A few days ago I wrote about the surprising discovery that Tea Party darling and Texas Republican Senator Ted Cruz, now strongly hinting at a presidential run in 2016, was born in Canada to an American mother but a Cuban immigrant father who was not a US citizen.
The birthers who have been waging a futile quest to delegitimize president Obama by saying that the ‘natural born citizen’ requirement for the position of president and vice president take the extreme position that only those people who were born in the US to parents who were both US citizens at the time of birth meet that threshold. (The actual law says something quite different.) So at least in the birthers’ eyes it would seem that Cruz strikes out.
But it turns out that he is not the only one with a birther problem. Another potential candidate Marco Rubio, Republican senator from Florida, was born in the US in 1971 to Cuban parents who came to the US in 1956 but became naturalized citizens only in 1975. This article goes into great detail as to why Rubio is ineligible. This is not because of standard birther reasoning but apparently because when he was born he had dual citizenship with Cuba and the US under both country’s constitutions and thus did not have allegiance only to the US.
Then we have Louisiana governor Bobby Jindal. His parents came to US as immigrants from India just six months before he was born. So his mother was pregnant when she came to the US and that makes him one of the right-wing’s much-despised ‘anchor babies’, popularly assigned to babies whose pregnant mothers deliberately came to the US to deliver. The American Heritage Dictionary defines it as “a disparaging term for a child born to a noncitizen mother in a country that grants automatic citizenship to children born on its soil, especially when the child’s birthplace is thought to have been chosen in order to improve the mother’s or other relatives’ chances of securing eventual citizenship”, though some restrict the term to just children born to undocumented immigrants.

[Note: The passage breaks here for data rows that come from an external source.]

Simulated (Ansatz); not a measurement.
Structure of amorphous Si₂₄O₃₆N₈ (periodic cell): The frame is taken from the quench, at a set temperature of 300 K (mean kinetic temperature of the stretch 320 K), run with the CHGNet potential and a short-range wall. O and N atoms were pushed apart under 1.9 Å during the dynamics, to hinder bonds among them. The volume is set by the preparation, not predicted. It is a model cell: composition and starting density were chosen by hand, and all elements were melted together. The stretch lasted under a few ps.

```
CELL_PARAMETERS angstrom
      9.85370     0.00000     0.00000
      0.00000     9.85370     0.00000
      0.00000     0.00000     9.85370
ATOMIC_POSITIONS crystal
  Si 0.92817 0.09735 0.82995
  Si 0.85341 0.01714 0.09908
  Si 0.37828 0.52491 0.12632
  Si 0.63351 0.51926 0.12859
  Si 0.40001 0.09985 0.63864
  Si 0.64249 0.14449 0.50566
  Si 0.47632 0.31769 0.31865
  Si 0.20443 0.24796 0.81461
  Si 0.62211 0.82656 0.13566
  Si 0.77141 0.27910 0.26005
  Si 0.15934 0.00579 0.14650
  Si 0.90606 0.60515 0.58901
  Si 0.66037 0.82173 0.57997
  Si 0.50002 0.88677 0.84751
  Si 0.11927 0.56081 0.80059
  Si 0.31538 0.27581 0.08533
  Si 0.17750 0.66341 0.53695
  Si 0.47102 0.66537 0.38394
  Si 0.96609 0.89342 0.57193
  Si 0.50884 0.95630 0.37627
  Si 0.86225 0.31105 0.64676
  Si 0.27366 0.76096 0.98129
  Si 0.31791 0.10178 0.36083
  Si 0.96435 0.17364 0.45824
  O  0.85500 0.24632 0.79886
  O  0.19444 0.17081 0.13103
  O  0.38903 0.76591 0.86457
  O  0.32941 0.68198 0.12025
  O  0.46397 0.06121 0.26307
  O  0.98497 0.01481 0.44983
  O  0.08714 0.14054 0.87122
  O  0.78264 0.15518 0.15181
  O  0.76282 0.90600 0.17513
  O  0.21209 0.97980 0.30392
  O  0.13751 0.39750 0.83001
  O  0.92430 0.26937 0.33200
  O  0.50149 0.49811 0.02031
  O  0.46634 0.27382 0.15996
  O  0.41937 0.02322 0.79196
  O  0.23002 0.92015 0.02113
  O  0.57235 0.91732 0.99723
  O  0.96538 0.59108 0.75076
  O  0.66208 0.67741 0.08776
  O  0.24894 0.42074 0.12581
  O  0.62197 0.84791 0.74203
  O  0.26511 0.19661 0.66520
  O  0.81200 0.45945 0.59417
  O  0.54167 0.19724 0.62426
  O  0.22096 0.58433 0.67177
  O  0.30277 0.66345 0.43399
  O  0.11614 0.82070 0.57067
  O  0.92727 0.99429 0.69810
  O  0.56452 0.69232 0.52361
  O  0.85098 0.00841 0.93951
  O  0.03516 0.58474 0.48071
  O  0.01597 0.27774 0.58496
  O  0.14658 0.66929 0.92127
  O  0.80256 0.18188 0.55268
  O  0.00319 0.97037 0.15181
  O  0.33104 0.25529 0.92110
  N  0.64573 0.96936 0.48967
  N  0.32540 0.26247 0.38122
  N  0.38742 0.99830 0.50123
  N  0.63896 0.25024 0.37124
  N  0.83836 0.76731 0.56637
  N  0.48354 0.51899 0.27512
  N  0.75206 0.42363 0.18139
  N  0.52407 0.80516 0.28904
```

So will the birthers use the forensic skills they honed in their opposition to Obama to try and torpedo Cruz, Rubio, and Jindal as well? Or is their ire reserved only for Democratic candidates? After all, John McCain was born in Panama and we did not hear much of a fuss about that in 2008. But McCain’s father was in the US navy and he was born in the Panama Canal Zone which at that time was under US control, so maybe he got a pass for that reason.
It may be that the birthers will be quiet about these three candidates. Political partisans tend to be quite willing to jettison principles in order to support candidates they like. For example, conservative evangelical Republicans praise ‘traditional values’ and see unwed motherhood as a sign of moral degeneracy. But they abruptly changed gears when Sarah Palin’s daughter was revealed to be pregnant. Suddenly that fact was praised as showing that it demonstrated that Palin was a ‘real American’ dealing with the kinds of issues that ordinary people faced. Similarly many Democrats who condemned Bush’s violations of civil liberties suddenly became apologists for those same actions when Obama did them.
But it will be fun to see how the party deals with these birther issues. I would not be surprised if the other putative Republican candidates Rand Paul, Paul Ryan, and Rick Santorum bring it up covertly. Rick Santorum may be tempted to do so since he is the oldest and desperate to be president and may feel that 2016 is his last chance.
But the best chance of this happening is if Donald Trump decides that he wants to be the outsider businessman candidate, 2016’s version of Herman Cain. He is crazy enough to say and do anything just to draw attention to himself.
So I think we should urge Donald Trump to run for president in 2016! Run, Donald, run!